Earlier this year, Google announced that Universal Analytics (GA) will sunset by July 2023. Users of Universal Analytics 360 have a bit more time, until October 2023, before the tool is deprecated. The replacement, Google Analytics 4 (GA4), promises to capture more advanced analytics but comes with a steep price – reimplementing analytics across your current tech stack.
In this blog, we will explore the reasons behind GA’s deprecation, how you can run the old and new versions simultaneously with Segment, and a solution to future-proof your tech stack.
The benefits of Google Analytics 4
The deprecation of Google Universal Analytics is no small update. Long recognized as the best-of-breed for marketers, GA measures website performance and details customer insights that help determine the success of marketing efforts. It has long been praised for its ease of use and setup.
There are many reasons why Google is migrating customers to GA4.
Google Universal Analytics relied heavily on the third-party cookie. For those unfamiliar, cookies are bits of code added to websites as a way to track user web activity. Instead of hosting user web activity on company servers, cookies are stored on the user’s browser. While some cookies track a user’s behavior on-site, there are others, namely third-party cookies, that follow a user’s behavior across the web. If you’ve ever searched the internet for a new mattress and you see mattress ads shortly after, that’s third-party cookies at work.
However, Google has put businesses on notice: it’s set to remove all third-party cookies from its browser, Chrome, as businesses seek to implement privacy-preserving alternatives such as first-party data. (Originally scheduled for 2022, this change has since been pushed to 2024.)
This is very much a sign of the times – more and more businesses are looking to adopt a first-party data strategy to comply with internet and government privacy regulations.
Another change from GA to GA4 is in its underlying data model. In GA4, you can expand from “sessions” (think page views, pages per visit, average session time, etc.) to “events.”
The benefit of an event-based model is that it offers deeper insights to marketers across all of their websites and mobile apps. Event-based targeting enables marketers to track metrics like button clicks, video plays, scrolls, and customer journeys, and even create customized solutions like lookalike audiences based on past user events that target net new leads who have similar digital behaviors.

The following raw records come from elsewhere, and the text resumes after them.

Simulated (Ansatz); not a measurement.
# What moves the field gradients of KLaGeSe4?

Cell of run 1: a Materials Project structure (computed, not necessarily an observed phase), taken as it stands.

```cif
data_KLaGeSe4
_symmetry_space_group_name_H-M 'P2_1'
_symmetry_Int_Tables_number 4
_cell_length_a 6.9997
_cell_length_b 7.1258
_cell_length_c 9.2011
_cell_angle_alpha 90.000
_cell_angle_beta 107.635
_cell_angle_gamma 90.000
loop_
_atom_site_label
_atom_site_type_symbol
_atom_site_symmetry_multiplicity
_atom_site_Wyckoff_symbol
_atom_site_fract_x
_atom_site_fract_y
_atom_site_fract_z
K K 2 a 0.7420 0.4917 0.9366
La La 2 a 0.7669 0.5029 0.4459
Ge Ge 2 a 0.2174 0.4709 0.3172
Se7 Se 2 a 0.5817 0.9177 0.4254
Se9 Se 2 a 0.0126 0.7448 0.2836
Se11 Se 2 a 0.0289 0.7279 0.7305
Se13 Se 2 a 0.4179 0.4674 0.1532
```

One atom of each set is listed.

However, with great power comes great responsibility: namely, an intense setup.
Depending on the size and sophistication of your existing set-up with GA, it could take your engineering team weeks if not months to re-instrument your tracking like-for-like in GA4. Thankfully, using a CDP like Segment, you can migrate over at the flip of a switch.
Add Google Analytics 4 as a Segment destination - a marketer’s guide
Just like when you move to a new house, you aren’t going to set up every room in the exact same way it was in your old house. In your new home, you’ll have rooms with different layouts, even if the bulk of your furniture remains the same. When it’s time to pack, you should take the time to clean up and consolidate what you bring with you. Moving to a new technology isn't all too different.
The good news is, Segment customers looking to switch to GA4 don’t have to face the restructure alone. Google Universal Analytics is one of Segment’s most popular destinations. And did you know we already offer a GA4 destination as well?
Segment lets you run GA and GA4 in parallel, as you get up to speed on the new event-based paradigm. Business users can customize how their Segment events map to GA4 events within the Segment app. Segment customers can test GA and GA4 in parallel before they commit to GA4 while using the same data source. Marketers should keep GA as the “source of truth” until you collect sufficient data in GA4, when you can begin to report on GA4’s analytics.
By using GA and GA4 in tandem, you collect data in a familiar way while you navigate the latest features of GA4.
As we explain how to integrate Segment sources and destinations, now is a great time to grab your favorite engineer.
Update your tech stack - an engineer’s guide
To take us back to the moving house analogy, you’ll want to make any changes to the house cosmetics before you set up your furniture in each room. Painting the walls is a lot easier before furniture is introduced and saves you time and labor in the long run.
Consider the order of operations as you migrate. Since Segment’s CDP captures event-based data, your migration to GA4 is a smart time to introduce Segment to your data infrastructure.
Take this time to evaluate your tech stack and understand if your current tools are serving your business needs.
Begin by asking your business users a few questions:
What touchpoints are involved in our customer journey?
What bottlenecks exist in our customer journey?
Which KPIs are we looking to drive?
What questions do we have about our customers but cannot answer?
Once you evaluate which tools are helping your team answer these questions, decide what you need to introduce (or eliminate) to find resolution.
Simply migrating to GA4 will be labor intensive and in the end, you may realize it’s not solving your company’s needs. Internal teams need to collaborate on the underlying data needed to achieve business goals.
Segment unifies all of your connections into a single API, which makes the process of connecting to data sources and destinations easier. Once set up, connecting to a new data source typically only requires inserting a JavaScript code snippet or call to Segment SDK.